Characterizing examples

Picking this 16739 comment into generalization, let’s think about what purposes examples serve:

  • Demos. Users flash this, and can right away explore what RIOT can do, play with it, learn the high-level concepts and verify their understanding of what their hardware can do.

    Examples: filesystem, gcoap, saul, nimble_heart_rate_sensor

  • Utilities: Similar to demos, but with the additional expectation that you’d just flash them and start using them in almost a productive setup.

    Examples: gnrc_border_router, maybe ccn-lite-relay

  • Scaffolding to start own applications: You can flash this, but usually you’d start editing there until you’re fed up with the “helloworld” name and copy what by now has become an own project of yours into a separate folder.

    Examples: gcoap (esp. server side), hello-world, usbus_minimal

  • Illustrations of concrete APIs and how to use them.

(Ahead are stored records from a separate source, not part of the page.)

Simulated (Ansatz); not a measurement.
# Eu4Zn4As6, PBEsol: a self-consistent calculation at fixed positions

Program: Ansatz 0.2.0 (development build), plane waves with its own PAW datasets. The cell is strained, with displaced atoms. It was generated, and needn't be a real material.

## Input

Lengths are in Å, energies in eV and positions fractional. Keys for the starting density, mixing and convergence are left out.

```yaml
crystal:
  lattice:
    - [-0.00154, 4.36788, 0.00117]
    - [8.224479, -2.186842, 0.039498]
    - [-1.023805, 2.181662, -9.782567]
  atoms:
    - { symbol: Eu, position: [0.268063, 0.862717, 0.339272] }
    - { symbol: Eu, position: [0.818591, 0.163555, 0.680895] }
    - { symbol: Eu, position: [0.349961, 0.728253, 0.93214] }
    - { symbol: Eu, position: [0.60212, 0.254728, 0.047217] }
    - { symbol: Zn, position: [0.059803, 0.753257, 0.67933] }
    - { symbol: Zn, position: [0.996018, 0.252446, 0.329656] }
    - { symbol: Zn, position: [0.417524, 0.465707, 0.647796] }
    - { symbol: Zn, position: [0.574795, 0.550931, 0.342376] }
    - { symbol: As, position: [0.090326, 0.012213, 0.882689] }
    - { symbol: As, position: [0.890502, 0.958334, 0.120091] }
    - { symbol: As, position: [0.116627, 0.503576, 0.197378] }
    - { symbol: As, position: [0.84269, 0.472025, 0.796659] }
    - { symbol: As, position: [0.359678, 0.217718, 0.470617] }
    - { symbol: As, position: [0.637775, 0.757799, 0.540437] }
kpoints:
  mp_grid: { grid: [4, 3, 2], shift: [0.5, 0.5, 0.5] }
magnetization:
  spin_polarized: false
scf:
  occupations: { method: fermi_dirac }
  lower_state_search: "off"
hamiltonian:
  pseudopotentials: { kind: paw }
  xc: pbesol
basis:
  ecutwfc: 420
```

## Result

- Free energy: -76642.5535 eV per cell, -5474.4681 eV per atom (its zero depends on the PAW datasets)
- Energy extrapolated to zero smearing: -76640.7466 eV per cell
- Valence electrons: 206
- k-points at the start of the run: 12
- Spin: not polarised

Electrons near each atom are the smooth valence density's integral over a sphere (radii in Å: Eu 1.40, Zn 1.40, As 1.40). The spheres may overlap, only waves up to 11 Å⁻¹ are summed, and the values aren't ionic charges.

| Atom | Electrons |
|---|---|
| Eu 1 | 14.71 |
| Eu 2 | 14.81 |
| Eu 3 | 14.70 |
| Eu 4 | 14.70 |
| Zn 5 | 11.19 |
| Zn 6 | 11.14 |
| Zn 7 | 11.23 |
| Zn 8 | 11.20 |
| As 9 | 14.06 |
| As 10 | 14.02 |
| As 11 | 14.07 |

    Examples: the TCP Echo server of the abovementioned issue, dtls-echo, timer_periodic_wakeup

  • Build and hardware testing:

    Examples: everything in test

The reason I’m pulling test in here is that time and again when trying to understand an API I grep to the examples, find nothing, but the tests work perfectly fine to serve the “Illustration of a concrete API” case.


So far, I don’t have a point to make, but more of an open question:

Is the line currently drawn between tests and examples the right one? Do API examples water down the more read-to-start examples? Did we see feedback from newcomers who try to navigate the examples?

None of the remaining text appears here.